The 2016-17 General Fund budget is $32,126,334 and the district’s current total mill levy is 65.289. The district mill levy is broken into 4 funds: General 20 mills, Capital Outlay 8 mills, Local Option Budget (LOB) 11.203 mills and Bond Debt/Interest 26.086 mills. Since 2009, Andover Public Schools has reduced its operating budget by more than $5 million. The district has also reduced summer school offerings, field trips, maintenance, building budgets, coaching positions and other expenditures to continue giving more to the classroom. In 2014-15, Andover was ranked the fifth most efficient district in per-pupil spending in the state. The most up-to-date cost per Andover student is approximately $10,754, and 19 percent of this cost is debt service to bonds and interest.
Though our general fund has been extremely tight, we are pleased that our current outstanding bonds are scheduled to be paid off by September 2019. As of July 1, 2007, the district had $99,755,000 in debt, but in the last nine years it has aggressively paid or refinanced $58,955,000. While all of USD 385’s issues have been paid in a 10-15 year term, most Kansas districts average a 15-20 or even 30-year payoff term. Andover has a current bond indebtedness of $40,800,000 and makes approximately $13 million in payments a year. State Aid is covering 46 percent of the debt issued for our current bonds. Legislation states that any new debt incurred by the district would receive 24 percent State Aid. One thing to note about bond dollars is that state statute requires funds levied (26.086 mills) by the district to be used only toward paying off annual principal and interest payments of issued bonds.

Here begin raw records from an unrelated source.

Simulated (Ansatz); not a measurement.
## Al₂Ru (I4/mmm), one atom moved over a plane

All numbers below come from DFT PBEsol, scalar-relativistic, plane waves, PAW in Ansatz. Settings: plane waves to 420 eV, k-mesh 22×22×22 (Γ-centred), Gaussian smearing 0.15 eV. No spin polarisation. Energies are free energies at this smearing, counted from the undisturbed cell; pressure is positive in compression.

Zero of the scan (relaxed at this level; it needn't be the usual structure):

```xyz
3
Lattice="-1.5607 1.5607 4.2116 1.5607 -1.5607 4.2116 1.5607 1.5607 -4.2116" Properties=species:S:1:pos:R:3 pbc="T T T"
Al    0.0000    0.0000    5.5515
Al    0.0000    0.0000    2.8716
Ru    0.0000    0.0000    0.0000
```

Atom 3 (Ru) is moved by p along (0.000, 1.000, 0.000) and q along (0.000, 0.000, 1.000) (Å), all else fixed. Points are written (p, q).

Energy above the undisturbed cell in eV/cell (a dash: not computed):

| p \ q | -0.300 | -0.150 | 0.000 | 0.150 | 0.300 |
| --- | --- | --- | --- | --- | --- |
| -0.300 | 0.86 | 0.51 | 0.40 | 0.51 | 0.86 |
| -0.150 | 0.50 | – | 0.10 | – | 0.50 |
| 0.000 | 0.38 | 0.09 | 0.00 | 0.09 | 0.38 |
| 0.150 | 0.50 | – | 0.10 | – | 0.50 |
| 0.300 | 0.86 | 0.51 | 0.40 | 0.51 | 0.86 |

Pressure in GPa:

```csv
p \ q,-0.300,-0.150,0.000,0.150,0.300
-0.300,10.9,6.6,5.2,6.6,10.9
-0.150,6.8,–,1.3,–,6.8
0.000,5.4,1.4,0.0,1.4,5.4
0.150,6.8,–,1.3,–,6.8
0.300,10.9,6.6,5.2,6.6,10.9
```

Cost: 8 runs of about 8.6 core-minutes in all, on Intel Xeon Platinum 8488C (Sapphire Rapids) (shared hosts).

USD 385 provides an excellent return on investment and our responsible debt management hasn’t gone unnoticed. Moody’s Investors Service recently upgraded the district’s bond rating to Aa3 from A1. The change reflects a higher credit quality and a lower level of credit risk from years past. It also shows the district’s improvement in liquidity and reserves. The report, released on August 2016, cites the district’s strong socioeconomic indicators, stable and increasing tax base and nearness to Wichita as a few of the reasons for the upgrade.